Page 1 of 1

VASP 6.4.0 with OpenACC+MPI+OpenMP+MKL

Posted: Fri May 05, 2023 4:55 pm
by seananderson
Hi all,

I am having difficulty compiling the OpenACC GPU port of VASP 6.4.0 with the Intel MKL and OpenMP parallelism. I have been following the official instructions.

I compiled succesfully with OpenACC+MPI and can use 4 MPI processes with 4 GPUs. The problem arises with the OpenMP threading that should be enabled in order to use more CPU resources on the local node.

The documentation mentions that 'libiomp5.so' should be linked, and references the relevant Makefile.include; however, this is not what happens when I try it. The '-mp' option links the internal NVOMP library and not the Intel OpenMP 'libiomp5.so'. The correct 'libmkl_intel_thread.so' library is linked in but no multi-threading happens, which is consistent behavior.

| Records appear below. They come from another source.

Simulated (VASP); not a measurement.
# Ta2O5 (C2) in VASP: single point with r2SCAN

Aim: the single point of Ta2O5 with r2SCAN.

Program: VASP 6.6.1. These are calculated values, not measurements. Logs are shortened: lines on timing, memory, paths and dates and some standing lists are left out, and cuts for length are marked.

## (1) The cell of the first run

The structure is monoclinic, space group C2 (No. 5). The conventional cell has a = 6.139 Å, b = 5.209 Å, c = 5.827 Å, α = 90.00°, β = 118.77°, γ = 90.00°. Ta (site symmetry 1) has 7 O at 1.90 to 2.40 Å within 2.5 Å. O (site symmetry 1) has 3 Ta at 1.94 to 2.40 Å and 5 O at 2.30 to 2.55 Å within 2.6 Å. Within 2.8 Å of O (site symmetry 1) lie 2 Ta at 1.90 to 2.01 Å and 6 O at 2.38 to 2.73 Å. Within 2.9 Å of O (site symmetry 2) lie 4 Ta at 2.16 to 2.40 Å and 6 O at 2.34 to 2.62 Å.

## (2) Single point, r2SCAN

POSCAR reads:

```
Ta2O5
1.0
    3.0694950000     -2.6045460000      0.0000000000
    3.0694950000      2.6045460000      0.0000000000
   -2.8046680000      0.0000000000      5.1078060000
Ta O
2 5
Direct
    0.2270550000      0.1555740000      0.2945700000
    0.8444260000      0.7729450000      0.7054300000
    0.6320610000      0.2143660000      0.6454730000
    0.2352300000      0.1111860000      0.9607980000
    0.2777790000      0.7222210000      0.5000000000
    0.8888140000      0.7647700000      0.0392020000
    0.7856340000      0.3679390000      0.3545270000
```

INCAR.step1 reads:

If I forcefully link 'libiomp5.so' explicitly, the binary segfaults immediately when executed. I have seen some reports that the NVOMP and Intel OpenMP libraries are incompatible, so this also seems to be consistent behavior.

I am sure that there is some easy way to get the the OpenMP threading working between the NVHPC toolchain and the Intel MKL, but I am stumped. Any advice on this is greatly appreciated! Below is my Makefile.include for reference, but it is nothing special.

Code: Select all

# Default precompiler options
CPP_OPTIONS = -DHOST=\"LinuxNV\" \
              -DMPI -DMPI_INPLACE -DMPI_BLOCK=8000 -Duse_collective \
              -DscaLAPACK \
              -DCACHE_SIZE=4000 \
              -Davoidalloc \
              -Dvasp6 \
              -Duse_bse_te \
              -Dtbdyn \
              -Dqd_emulate \
              -Dfock_dblbuf \
              -D_OPENMP \
              -D_OPENACC \
              -DUSENCCL -DUSENCCLP2P

CPP         = nvfortran -Mpreprocess -Mfree -Mextend -E $(CPP_OPTIONS) $*$(FUFFIX)  > $*$(SUFFIX)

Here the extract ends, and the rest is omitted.